Python 3 - Recursively finding n-digit code with and without unique digits

Question

I am a Python novice who took one course on the subject last semester, which really sparked my interest. Right now I am trying to figure out some more "advanced" concepts on my own, the first one being recursion. I have been trying an exercise from a handbook I'm following, which basically boils down to: "recursively find a n-digit code consisting out of unique digits between 0 and 9."

This builds upon the previous exercise, which does not have the requirement of unique digits. I solved that one as shown below.

#Ask user for a code
code = input("Insert code as integer:\n")
#Usable digits in the code
digits = ['0','1','2','3','4','5','6','7','8','9']
#Initialization
result = ['' for i in range(len(code))]
counter = 0

def crack_code(digits, pos, code, result):
    global counter
    
    #Fill code
    #For loop tries all digits sequentially
    #Recursion: all positions will be filled
    #0000 , 0001 ... 9998 , 9999
    if pos < len(code):
        for digit in digits:
            result[pos] = digit
            crack_code(digits, pos + 1, code, result)
    
    #Code filled completely
    else:
        counter += 1
    
    #Print matching result
        if ''.join(result) == code:
            print(f"\nCracked code: {''.join(result)}\nCounter: {counter}")
            return
        
import time
t1 = time.time()
crack_code(digits, 0, code, result)
t2 = time.time()
t_tot = t2 - t1
print(f"Computation time: {t_tot:.3f} seconds")

However, upon visualizing this code on PythonTutor (a website you guys are likely familiar with) it turns out that this code is not efficient at all. Upon asking to find eg "29" it continues all the way to 99 before quitting. It will always exhausts all possibilities, even after the correct one has been found.

Question 1: [SOLVED by joao] how can I incorporate a stop once the result has been found? I though I did that by including a return in the #Print matching result block ...

Question 2: how could I include the constraint of unique digits? I tried:

if pos < len(code):
    for digit in digits:
        if digit not in result:
            result[pos] = digit
        crack_code(digits, pos + 1, code, result)

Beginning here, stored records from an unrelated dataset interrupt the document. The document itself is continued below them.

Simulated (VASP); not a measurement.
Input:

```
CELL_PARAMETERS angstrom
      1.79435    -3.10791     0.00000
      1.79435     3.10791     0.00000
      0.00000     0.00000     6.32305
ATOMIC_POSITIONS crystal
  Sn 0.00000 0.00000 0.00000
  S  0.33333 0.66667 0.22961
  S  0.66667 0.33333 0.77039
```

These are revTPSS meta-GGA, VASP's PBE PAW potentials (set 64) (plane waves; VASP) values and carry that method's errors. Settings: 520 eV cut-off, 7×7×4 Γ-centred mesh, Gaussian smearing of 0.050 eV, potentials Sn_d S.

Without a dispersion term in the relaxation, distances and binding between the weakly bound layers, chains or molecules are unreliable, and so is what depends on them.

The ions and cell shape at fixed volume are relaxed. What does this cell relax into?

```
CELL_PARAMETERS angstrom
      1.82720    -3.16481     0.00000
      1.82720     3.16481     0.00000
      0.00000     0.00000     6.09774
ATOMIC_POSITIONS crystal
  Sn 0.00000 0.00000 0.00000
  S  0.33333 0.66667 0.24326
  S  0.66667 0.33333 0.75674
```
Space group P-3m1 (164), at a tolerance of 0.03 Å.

Which worked as long as the digits are sorted, ie 1234, 2345 but not 7654, 9172... I feel like I'm somewhat on the right track but not quite there. This version also does not appear any quicker than the unconstrained one (likely because all options are tried anyway as mentioned before).

Question 3: when inputting 6789 as the code, I get a very strange output, which I can not explain. However, this only happens in the constrained version.

Insert code as integer:
6789

Cracked code:6789
Counter:6790

Cracked code:6789
Counter:6800

Cracked code:6789
Counter:6890

Cracked code:6789
Counter:6900

Cracked code:6789
Counter:6990

Cracked code:6789
Counter:7000

Cracked code:6789
Counter:7790

Cracked code:6789
Counter:7800

Cracked code:6789
Counter:7890

Cracked code:6789
Counter:7900

Cracked code:6789
Counter:7990

Cracked code:6789
Counter:8000

Cracked code:6789
Counter:8790

Cracked code:6789
Counter:8800

Cracked code:6789
Counter:8890

Cracked code:6789
Counter:8900

Cracked code:6789
Counter:8990

Cracked code:6789
Counter:9000

Cracked code:6789
Counter:9790

Cracked code:6789
Counter:9800

Cracked code:6789
Counter:9890

Cracked code:6789
Counter:9900

Cracked code:6789
Counter:9990

Cracked code:6789
Counter:10000
Computation time: 0.018 seconds

Any suggestions would be greatly appreciated!

Thanks for your time!

Ben

Answer 1

Answering Question1 : this is an ideal use case for exceptions .

The problem with 'return' is that your recursion has piled up many calls to crack_code, and return only brings you back one level, to where you last called crack_code. Since that's inside a 'for' loop, it'll continue looping.

To break out of all the crack_code calls, define a new exception class:

class MyException(Exception):
    pass

(name it whatever you want). When you have found the result, instead of return use this:

raise MyException()

This will propagate up the entire call stack. If you leave it like this, your program will end (which is what you want) with an ugly error message and stack trace (that's messy), so to finish gracefully you need to catch the exception:

import time
t1 = time.time()
try:
    crack_code(digits, 0, code, result)
except MyException:
    # We go through here only if we cracked the code
    print('found!')
# We execute this in every case
t2 = time.time()
t_tot = t2 - t1
print(f"Computation time: {t_tot:.3f} seconds")